Nigel Hamilton. Montgomery: D-Day Commander. Washington, D.C.: Potomac Books, 2007. xiv + 142 pp. $13.95 (paper), ISBN 978-1-57488-904-8.
Reviewed by Antoine Capet (Université de Rouen)
Published on H-Albion (November, 2007)
Battles of Egos
Just as devotees of "Monty" will be familiar with Nigel Hamilton's copious output on the great soldier (he was Bernard Montgomery's official biographer, with three comprehensive volumes published between 1981 and 1986), specialists of Churchill studies will remember Raymond Callahan's older book on Winston Churchill, Churchill: Retreat from Empire (1984). This year, Dennis E. Showalter's handy series, Military Profiles, offers a short biography of Montgomery as military commander, while the University Press of Kansas publishes a monograph on what is arguably (and incredibly) a new topic. In contrast to John Keegan's well-known edited collection, Churchill's Generals (1991), which concentrates on individual generals, Callahan's new book, Churchill and His Generals, examines relations between Churchill and the men who worked under him. Churchill and His Generals must not have been an easy book to write; it is not an easy book to read, and therefore not an easy book to review.

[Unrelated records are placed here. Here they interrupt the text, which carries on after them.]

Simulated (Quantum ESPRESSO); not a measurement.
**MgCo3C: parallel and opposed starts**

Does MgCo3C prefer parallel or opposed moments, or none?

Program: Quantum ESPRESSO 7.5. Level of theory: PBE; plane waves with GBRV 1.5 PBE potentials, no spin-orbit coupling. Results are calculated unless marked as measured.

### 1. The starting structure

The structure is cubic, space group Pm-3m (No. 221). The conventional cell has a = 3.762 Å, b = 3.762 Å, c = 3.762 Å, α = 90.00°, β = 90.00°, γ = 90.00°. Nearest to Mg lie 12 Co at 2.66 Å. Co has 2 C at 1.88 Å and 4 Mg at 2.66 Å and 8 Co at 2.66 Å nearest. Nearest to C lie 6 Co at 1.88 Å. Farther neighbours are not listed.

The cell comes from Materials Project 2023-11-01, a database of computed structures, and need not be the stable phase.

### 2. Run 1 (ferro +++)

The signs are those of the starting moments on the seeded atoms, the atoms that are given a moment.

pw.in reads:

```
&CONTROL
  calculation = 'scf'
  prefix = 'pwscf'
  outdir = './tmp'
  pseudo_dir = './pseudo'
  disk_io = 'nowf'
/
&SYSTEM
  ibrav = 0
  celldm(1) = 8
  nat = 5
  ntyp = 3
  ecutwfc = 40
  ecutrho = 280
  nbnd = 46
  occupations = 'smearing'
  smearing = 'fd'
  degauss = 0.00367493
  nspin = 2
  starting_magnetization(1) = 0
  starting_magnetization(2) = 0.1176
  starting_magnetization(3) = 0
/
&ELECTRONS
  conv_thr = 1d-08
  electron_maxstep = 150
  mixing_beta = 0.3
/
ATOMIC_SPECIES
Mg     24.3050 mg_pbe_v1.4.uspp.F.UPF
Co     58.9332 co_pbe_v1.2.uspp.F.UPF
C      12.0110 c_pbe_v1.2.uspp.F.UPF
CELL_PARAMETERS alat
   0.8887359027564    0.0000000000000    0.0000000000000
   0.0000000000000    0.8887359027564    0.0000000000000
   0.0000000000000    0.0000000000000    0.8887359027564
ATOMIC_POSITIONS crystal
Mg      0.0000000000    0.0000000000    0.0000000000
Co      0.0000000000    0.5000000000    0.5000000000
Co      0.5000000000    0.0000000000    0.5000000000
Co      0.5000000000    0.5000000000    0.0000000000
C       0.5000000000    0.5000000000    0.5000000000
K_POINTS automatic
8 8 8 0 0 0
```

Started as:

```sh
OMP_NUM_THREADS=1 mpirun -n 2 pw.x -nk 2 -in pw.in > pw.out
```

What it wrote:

The subject is an extremely complex one (which may explain why nobody had tackled it before), since it draws on highly technical military considerations. The military in modern times involves intricate economic, industrial, technological, diplomatic, geopolitical, electoral, cultural, and psychological elements. These elements are often mutually incompatible, frequently resulting in an intractable situation for war leaders, let alone historians and commentators who try to recapture the mental process of the times in top government circles or in battlefield headquarters and assess the merits of warlords and the decisions that they made. Callahan strives to concentrate on his stated subject--the relations between Churchill and his generals--but to examine these relationships in depth, he also provides the ins and outs of the generals' strategies and tactics as well as the way they tried (or not) to justify them before a highly critical Churchill ("the first prime minister since Wellington in 1829 to have been a regular soldier," [p. 235]), whose perception of them, as stated to his entourage and in his memoirs, is also given in detail.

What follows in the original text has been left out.